I don't know why I actively avoided reading Bossypants by Tina Fey for so long.  Maybe, like your average high-school-aged person, I shrank away because it just seemed too popular.  But it's a memoir!  And it's funny!  And Mean Girls remains one of my favorite ever movies (for whatever that does or doesn't reveal about my twisted mind).  So I read it, and it was worth it.  It's not the best organized memoir ever, but Fey's musings on growing up weird in summer theater programs are totally worth it.  (I've always wanted to do everything, usual at once, and so I read this wistfully wishing that I had been a summer theater program kid.  It's like my periodic longing to have been born Joni Mitchell instead of, well, you know, me with moderate guitar-playing abilities.)  And so are her feminist observations on the impossibilities of women's fashion, totally worth it.  I laughed out loud at her impeccable use of the word "asshat" and, frankly, have still been laughing for days.  I can't explain it, quotes won't do it justice, as comedy is never as funny the second time around.  So just go read it already!
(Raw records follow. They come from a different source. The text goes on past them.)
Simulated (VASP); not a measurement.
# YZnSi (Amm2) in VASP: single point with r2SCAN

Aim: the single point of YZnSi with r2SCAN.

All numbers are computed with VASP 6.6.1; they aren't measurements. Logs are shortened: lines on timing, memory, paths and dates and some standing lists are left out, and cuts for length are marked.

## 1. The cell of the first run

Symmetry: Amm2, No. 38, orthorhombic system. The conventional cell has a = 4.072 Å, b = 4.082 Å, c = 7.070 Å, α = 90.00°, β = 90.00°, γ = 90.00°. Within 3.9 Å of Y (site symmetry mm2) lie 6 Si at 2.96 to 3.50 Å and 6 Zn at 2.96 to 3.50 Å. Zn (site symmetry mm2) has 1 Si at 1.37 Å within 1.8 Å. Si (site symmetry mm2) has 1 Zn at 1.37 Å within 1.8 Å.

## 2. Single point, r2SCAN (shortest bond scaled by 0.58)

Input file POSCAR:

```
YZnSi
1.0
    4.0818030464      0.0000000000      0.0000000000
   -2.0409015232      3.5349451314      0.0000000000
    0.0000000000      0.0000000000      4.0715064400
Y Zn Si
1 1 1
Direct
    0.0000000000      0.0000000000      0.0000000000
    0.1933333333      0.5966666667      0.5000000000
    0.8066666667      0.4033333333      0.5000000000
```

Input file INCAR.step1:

Also read by beautiful Lake Michigan in Chicago this past week:  Radio Shangri-La:  What I Learned in Bhutan, the Happiest Kingdom on Earth by Lisa Napoli.  Interesting memoir about a woman who is a successful professional journalist for NPR, but is nonetheless harboring the usual mid-life doubts (did I take the right path?  do enough?  create the right family, or not?) and struggling to find what it means to her to be happy.  When she is asked to be a radio consultant in the country of Bhutan.  Bhutan is a tiny country of about 650,000 people right between India and China that has only recently modernized enough to embrace radio and other outside (read: Western) influences.  It's famous mostly for being the only Buddhist kingdom on earth, and for having a commitment to "Gross National Happiness" rather than the usual GNP.  So Napoli goes, almost on a whim, to help them "professionalize" the station, and her readers are taken on a tour of the country and culture from a slightly inside perspective.  Napoli's story reads like the tale of a hard-headed realist and so is of an entirely different flavor from Gilbert's more famous and more fable-ish Eat Pray Love.  Napoli deliberately eschews the happy romantic ending, but what she gives instead is lovely.  I've been recommending this to my media activist friends already.  My only hesitation was her rather knee-jerk negativity toward her young friend who wants to emigrate to the U.S.--why?  yes, it's tough to do, but why not at least support her curiousity?--and said young friend runs off and tries it anyway, landing back in Bhutan and pregnant a little while later.  Still.  Very fun beach read, and one that touches on life's meaning in ways that make you feel solid, in the hands of an author with both feet on the ground.